How to avoid breaking your SEO when doing A/B tests
“[…] we’re glad you’re testing! A/B and multivariate testing are great ways of making sure that what you’re offering really appeals to your users.”
– Google
We do A/B tests to improve the quality of our website and, ultimately, conversion. But we don’t want to lose traffic during the test or as a result from it. Low value pages, speed loss and crawl budget loss may cause a drop in the search results. Or do they?
Here we pinpoint the reasons why A/B tests could be bad for SEO and then give 5 rules to avoid this.

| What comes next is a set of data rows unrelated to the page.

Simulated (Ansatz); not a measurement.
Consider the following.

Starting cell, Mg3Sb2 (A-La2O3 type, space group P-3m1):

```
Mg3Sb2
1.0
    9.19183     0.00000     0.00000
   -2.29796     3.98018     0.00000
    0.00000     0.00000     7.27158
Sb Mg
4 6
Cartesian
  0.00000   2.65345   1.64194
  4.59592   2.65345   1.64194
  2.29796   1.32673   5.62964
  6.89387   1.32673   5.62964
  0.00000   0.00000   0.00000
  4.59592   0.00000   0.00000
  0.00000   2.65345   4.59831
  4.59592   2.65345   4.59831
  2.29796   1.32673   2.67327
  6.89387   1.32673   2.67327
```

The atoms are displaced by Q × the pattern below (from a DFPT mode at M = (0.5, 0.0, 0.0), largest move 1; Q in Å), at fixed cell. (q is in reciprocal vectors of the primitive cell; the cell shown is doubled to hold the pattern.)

The bottomline: CRO and SEO aren’t meant to bite each other, but to work smoothly together for better results
Why could an A/B test be bad for SEO?
- A/B testing means having at least two different versions of a page. Here’s a risk of duplicate content issues.
- Redirect loops or wrong redirects (301 instead of 302) may occur.
- Badly set up tests can result in bad user experience (conflicting messages, bugs, etc.)
- The site speed may go down because of extra code, redirects, modifications, etc.
- A/B tests may win on conversions, but lose on SEO, if the SEO impact is not evaluated (e.g. changing a headline or copy, removing a sidebar, etc.).
The 5 rules to avoid CRO from negatively impacting SEO
1. Do not allow CRO and SEO items to influence each other
- By this, we mean that you shouldn’t do ‘SEO things’ that might interfere with CRO results. For instance: never change anything on a page while a test is running, it will mess up your test results. If you do need to make a change to a page, stop the experiment, update the page, and start a new test.
- If you want to see the impact of any SEO changes, try running it as a variation first, see this helpful article from Moz.
2. Follow the guidelines communicated by Google
- No cloaking
- Use a canonical
- Use 302 and not 301 redirections
- Only run the experiment as long as necessary.
Read more here.
3. Make sure the control version is the one that’s really live
When you are experimenting with test versions, this shouldn’t cost you rank losses. Therefore, the test versions should never be those that are indexed.
It’s very important that the original (or control) version remains the canonical one indexed by Google. This because we don’t want to influence the ranking of that page during the test. When we’ll have the outcome of the test, we will be sure that (from a user experience point of view) that is the best version, and we can let that page become the canonical.
4. Communicate to all teams about your tests
- Make sure to communicate ahead of time, not only when you start running the test.
- Have a centralized calendar to which A/B tests can be added, alongside marketing campaigns, development releases, content publications, industry events, etc.
Sharing your intentions saves a lot of time for teams trying to figure out why a website suddenly ‘changed’, or why users are reporting bugs, rankings are influenced, etc.
Things to tune with the teams involved:
- SEO team: will changes impact SEO? Are there any SEO plans that might impact the test?
- Marketing team: what about banner campaigns? Traffic mix changes? Upcoming events?
- Content team: major publications = traffic mix? Representative traffic in test?
5. Work with experts in both CRO and SEO
CRO and SEO are different disciplines, often practiced by different teams in the company. To avoid the one from having an undesirable impact on the other, it’s important to work closely together, and:
- Take SEO already into account when planning new tests.
- Make sure you are updated on the latest Google updates and changes.
- Be prepared to handle any unforeseen issues with CRO + SEO.
- Put together the best possible team.
If you follow the recommendations above, you’ll make sure that your A/B tests have no impact on your site in search results.